There was once a Cardinal shortstop who wore #1 before the Wizard.

As the Salt Lake Stingers swarm into AutoZone Park to face the Redbirds this weekend, longtime St. Louis Cardinal fans will notice a familiar face in the opponents’ dugout. If you had asked anyone remotely familiar with Cardinal baseball during the late Seventies what the future had in store for the denizens of Busch Stadium, the answer may have been one name: Garry Lewis Templeton. An electrifying young shortstop a quarter century ago, Templeton is now managing the Stingers, top farm club of the Anaheim Angels and leaders of the Pacific Coast League’s Central division. Considering Tempy’s rocky playing career, a manager’s seat is about the last place Cardinal fans would expect to find him.

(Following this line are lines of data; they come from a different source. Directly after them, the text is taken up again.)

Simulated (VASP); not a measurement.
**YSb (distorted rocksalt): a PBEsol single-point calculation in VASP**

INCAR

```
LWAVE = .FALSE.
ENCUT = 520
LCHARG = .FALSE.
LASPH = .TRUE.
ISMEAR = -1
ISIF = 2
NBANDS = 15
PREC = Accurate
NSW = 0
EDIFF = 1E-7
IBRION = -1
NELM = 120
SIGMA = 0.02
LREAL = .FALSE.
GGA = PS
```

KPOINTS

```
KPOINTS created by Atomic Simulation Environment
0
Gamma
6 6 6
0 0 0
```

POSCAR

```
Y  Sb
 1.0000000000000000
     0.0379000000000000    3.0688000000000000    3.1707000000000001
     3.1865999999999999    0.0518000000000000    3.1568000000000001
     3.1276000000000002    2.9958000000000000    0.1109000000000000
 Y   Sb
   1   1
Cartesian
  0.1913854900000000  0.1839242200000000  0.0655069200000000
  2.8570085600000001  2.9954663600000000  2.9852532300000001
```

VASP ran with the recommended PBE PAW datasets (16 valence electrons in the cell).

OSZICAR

Templeton broke into the big leagues in 1976 as a flashy, 20-year-old speed demon with an electrifying bat and a rally-killing glove at shortstop. He racked up 200 hits in only his second season, batting .322 and leading the National League in triples for the first of three consecutive years. He and catcher Ted Simmons provided St. Louis with a more-than-adequate representation at the 1977 All-Star Game.

In 1979 Templeton became the first player ever to accumulate 100 hits from each side of the plate (he remains one of only two to have pulled the trick). He hit .314 that year and followed up with a near-miss for the 1980 batting title, finishing third in the league behind Bill Buckner and teammate Keith Hernandez. All the while his glovework was astonishing fans. While he might botch a routine grounder, Templeton was capable of the kind of spectacular play matched at the time only by a soft-hitting kid trying to make a name for himself in San Diego.

As dynamic as Templeton was on the field, he was just as combustible in the clubhouse. He became famous for his retort in refusing to play in the 1980 All-Star Game, declaring, “If I ain’t startin’, I ain’t departin’.” His antics boiled over, though, on a hot summer day at Busch during the strike-shortened 1981 season. Cardinal fans — among the most loyal in professional sports — booed Templeton for failing to run out a routine grounder, the kind of lackadaisical play that seemed to be this mercurial star’s only hurdle on his way to Cooperstown. As Templeton turned and walked slowly back to the Cardinals bench, he threw an obscene gesture toward the Ladies Day crowd. St. Louis manager Whitey Herzog blew a fuse, leaped to the top of the dugout stairs, and literally pulled Templeton into the dugout. Only the interference of Templeton’s teammates prevented what might have been the most lopsided fight in baseball annals.

Upon his immediate suspension, Templeton came to grips with some demons and entered drug rehabilitation. He returned later that year and managed to hit .288 for a Cardinal team that contended for its division title through the last week of the season. It wasn’t enough to keep him in St. Louis.

Amid a flurry of trades during the ‘81 winter meetings, Herzog sent Templeton to San Diego for that light-hitting shortstop, another player who happened to wear the number one: Ozzie Smith. Had you asked most experts at the time of the deal, you would have heard that St. Louis got the short end of the stick. (As a 12-year-old Cardinal devotee, I for one was crushed.) Eleven gold gloves, three pennants, and a world championship later, though, the Wizard of Oz had reduced Garry Templeton to merely a blip on the radar screen of Cardinals history.

Templeton went on to have a reasonably productive career with the Padres. He helped San Diego to the 1984 pennant and remains second on the Padres all-time hit list. (He happens to be about 2,000 behind Tony Gwynn.) Last year — his first managing at the Triple-A level — Templeton’s Edmonton Trappers struggled to a third-place finish in the PCL’s Northern division with a record of 63-78. Anaheim stuck with Templeton as their affiliate moved to Salt Lake for the 2001 campaign. He now leads his Stingers into a first-place showdown with the Redbirds.

Twenty years ago, who would have imagined? Needless to say, that Cardinal on the Memphis jersey should look familiar to the Salt Lake skipper. If Garry Templeton represents nothing else in the world of baseball, he has to be the standard-bearer for second chances.

[Frank Murtaugh is the managing editor of Memphis magazine.]